What are some key results in algebraic number theory and how can they be proven?

[Diophantus]

Hi all,

I have been studying the Pisot-Vijayaraghavan numbers recently however I have little background in the basic theory of algebraic numbers. There are a number of standard results which the texts give without proof and which I haven't yet been able to prove myself.

Here are a few that are bugging me:

Let a = a(1) be an algebraic integer with conjugates a(2) , ... , a(k), then a(1), a(2), ... ,a(k) are distict.

Let a = a(1) be an algebraic integer with conjugates a(2) , ... , a(k), then a^n = a(1)^n is an algebraic integer with conjugates a(2)^n , ... , a(k)^n.

Let a = a(1) be an algebraic integer with conjugates a(2) , ... , a(k) and let P(x) be a monic polynomial with rational integer coefficients, then P(a) =/= 0 implies P(a(i)) =/= 0 for all i = 2 , ... , k.

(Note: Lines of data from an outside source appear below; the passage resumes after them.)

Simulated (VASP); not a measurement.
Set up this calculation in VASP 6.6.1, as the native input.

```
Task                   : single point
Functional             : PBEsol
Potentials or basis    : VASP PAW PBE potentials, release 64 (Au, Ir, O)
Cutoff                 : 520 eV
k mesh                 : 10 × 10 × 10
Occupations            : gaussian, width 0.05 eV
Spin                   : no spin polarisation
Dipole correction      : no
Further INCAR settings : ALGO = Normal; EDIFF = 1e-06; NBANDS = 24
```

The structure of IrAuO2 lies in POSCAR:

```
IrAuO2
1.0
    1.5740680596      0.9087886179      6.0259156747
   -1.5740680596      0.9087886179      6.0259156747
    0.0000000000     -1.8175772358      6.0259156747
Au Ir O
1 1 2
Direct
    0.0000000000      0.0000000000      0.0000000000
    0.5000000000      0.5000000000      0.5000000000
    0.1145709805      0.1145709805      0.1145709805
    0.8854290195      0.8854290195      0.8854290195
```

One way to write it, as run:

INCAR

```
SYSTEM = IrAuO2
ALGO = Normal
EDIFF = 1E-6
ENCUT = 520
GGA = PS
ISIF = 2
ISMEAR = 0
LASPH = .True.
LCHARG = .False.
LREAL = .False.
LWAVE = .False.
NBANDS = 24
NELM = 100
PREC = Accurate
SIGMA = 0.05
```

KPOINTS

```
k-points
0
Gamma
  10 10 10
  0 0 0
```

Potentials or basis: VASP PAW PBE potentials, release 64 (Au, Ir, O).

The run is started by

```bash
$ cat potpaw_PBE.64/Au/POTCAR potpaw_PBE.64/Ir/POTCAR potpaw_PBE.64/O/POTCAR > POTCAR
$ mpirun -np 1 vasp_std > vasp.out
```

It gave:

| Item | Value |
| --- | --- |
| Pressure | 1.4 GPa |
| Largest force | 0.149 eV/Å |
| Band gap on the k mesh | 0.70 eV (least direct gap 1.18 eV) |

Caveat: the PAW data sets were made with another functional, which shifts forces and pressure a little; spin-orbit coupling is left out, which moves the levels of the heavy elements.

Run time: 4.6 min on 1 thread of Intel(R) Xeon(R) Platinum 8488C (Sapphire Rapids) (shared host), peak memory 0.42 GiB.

Let a = a(1) be an algebraic integer with conjugates a(2) , ... , a(k) and let P(x) be a monic polynomial with rational integer coefficients, then P(a) is an algebraic integer with conjugates P(a(2)) , ... , P(a(k)).

Any hints on how to prove the above would be very useful.

Regards.

 

[Hurkyl]

Let a = a(1) be an algebraic integer with conjugates a(2) , ... , a(k), then a(1), a(2), ... ,a(k) are distict.

The conjugates of a are the roots of the minimal polynomial f of a. Assume f has a repeated root. Derive a contradiction. Derivatives will be useful. (Do you know f is irreducible?)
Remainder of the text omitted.